Bloomberg News

EU Probes Possible Chinese Evasion of Duties on Bicycles

September 26, 2012

The European Union threatened to extend to Indonesia, Malaysia, Sri Lanka and Tunisia a duty on bicycles from China, saying Chinese exporters may have used the four nations to evade the levy and undercut EU bike producers.

The European Commission opened an inquiry into whether Chinese exporters shipped bicycles to the 27-nation EU via the four countries to avoid paying a 48.5 percent anti-dumping duty. The levy, in place for 19 years, is meant to punish Chinese exporters for selling bikes in Europe below cost.

The request by the European Bicycle Manufacturers Association for the EU to open the probe “contains sufficient evidence that the anti-dumping measures on imports of bicycles originating in China are being circumvented by means of transshipment via Indonesia, Malaysia, Sri Lanka and Tunisia and by means of assembly operations of certain bicycle parts from China via Indonesia, Sri Lanka and Tunisia,” the Brussels-based commission said yesterday in the Official Journal.

Europe is stepping up scrutiny of alleged dumping and suspected trade-distorting state aid to Chinese manufacturers, raising the prospect of more European import duties to protect higher-cost producers. Most of the EU’s punitive tariffs against China penalize exporters for selling products below cost in the bloc and the Asian nation faces more EU anti-dumping duties than any other country.

Bike Subsidies

The EU on April 27 opened a probe into whether Chinese bikemakers receive government aid, a step that may lead the bloc to impose anti-subsidy duties against the country. The commission has nine months from that date to decide whether to impose provisional anti-subsidy tariffs and EU governments have 13 months to decide whether to apply “definitive” levies for five years.

To date, the EU has hit China with anti-subsidy duties only once when, in May 2011, it targeted imports of Chinese paper with levies as high as 12 percent. The five-year tariffs aimed to counter subsidies to China’s exporters of coated fine paper, which is used for books, brochures and magazines.

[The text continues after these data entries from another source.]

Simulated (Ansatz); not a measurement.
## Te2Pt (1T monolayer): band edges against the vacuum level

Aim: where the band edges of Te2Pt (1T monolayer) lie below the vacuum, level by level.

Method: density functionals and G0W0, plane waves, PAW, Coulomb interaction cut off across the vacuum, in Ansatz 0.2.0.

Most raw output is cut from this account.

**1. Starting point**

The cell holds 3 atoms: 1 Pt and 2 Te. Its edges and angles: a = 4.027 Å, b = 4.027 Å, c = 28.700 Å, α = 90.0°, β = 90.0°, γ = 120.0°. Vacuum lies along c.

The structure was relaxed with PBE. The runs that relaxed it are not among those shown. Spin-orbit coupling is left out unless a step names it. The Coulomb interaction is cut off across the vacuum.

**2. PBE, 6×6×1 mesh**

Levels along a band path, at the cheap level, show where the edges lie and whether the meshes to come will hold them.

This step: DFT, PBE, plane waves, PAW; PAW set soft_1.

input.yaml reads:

The bicycle association asked the EU on Aug. 14 to investigate on behalf of three European bike producers including Portugal’s Montagem e Comercio de Bicicletas and Romania’s Eurosport Dhs SA.

The EU said in March it would review the anti-dumping duty on Chinese bikemakers after China last year removed an export- quota system. The bloc said at the time it would consider extending, removing or amending the levy following an investigation that could last as long as 15 months.